There's also a ticket open to enable global snapshots for a single HDFS
instance: https://issues.apache.org/jira/browse/HADOOP-3637. While this
doesn't solve the multi-site backup issue, it does provide stronger
protection against programmatic deletion of data in a single cluster.
On Mon, Feb 9, 2009 at 5:22 PM, Allen Wittenauer <[EMAIL PROTECTED]> wrote:
> On 2/9/09 4:41 PM, "Amandeep Khurana" <[EMAIL PROTECTED]> wrote:
> > Why would you want to have another backup beyond HDFS? HDFS itself
> > replicates your data so if the reliability of the system shouldnt be a
> > concern (if at all it is)...
> I'm reminded of a previous job where a site administrator refused to make
> tape backups (despite our continual harassment and pointing out that he was
> in violation of the contract) because he said RAID was "good enough".
> Then the RAID controller failed. When we couldn't recover data "from the
> other mirror" he was fired. Not sure how they ever recovered, esp.
> considering what the data was they lost. Hopefully they had a paper trail.
> To answer Nathan's question:
> > On Mon, Feb 9, 2009 at 4:17 PM, Nathan Marz <[EMAIL PROTECTED]> wrote:
> >> How do people back up their data that they keep on HDFS? We have many TB
> >> data which we need to get backed up but are unclear on how to do this
> >> efficiently/reliably.
> The content of our HDFSes is loaded from elsewhere and is not considered
> 'the source of authority'. It is the responsibility of the original
> to maintain backups and we then follow their policies for data retention.
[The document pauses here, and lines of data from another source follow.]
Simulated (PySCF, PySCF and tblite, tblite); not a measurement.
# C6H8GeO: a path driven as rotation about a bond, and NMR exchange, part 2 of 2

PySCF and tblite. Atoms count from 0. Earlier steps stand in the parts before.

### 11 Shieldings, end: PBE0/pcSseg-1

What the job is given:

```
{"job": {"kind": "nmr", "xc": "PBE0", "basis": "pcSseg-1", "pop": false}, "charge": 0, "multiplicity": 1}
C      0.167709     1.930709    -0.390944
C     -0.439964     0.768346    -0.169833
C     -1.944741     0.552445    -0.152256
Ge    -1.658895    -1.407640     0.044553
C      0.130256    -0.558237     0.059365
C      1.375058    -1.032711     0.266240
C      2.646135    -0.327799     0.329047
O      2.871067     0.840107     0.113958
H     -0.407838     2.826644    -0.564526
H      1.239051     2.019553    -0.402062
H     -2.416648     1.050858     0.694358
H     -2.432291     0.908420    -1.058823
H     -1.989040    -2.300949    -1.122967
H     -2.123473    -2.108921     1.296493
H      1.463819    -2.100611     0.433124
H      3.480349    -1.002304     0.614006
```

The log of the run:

> For user generated content, we provide *limited* (read: quota'ed) NFS space
> that is backed up regularly.
> Another strategy we take is multiple grids in multiple locations that get
> the data loaded simultaneously.
> The key here is to prioritize your data. Impossible to replicate data gets
> backed up using whatever means necessary, hard-to-regenerate data, next
> priority. Easy to regenerate and ok to nuke data, doesn't get backed up.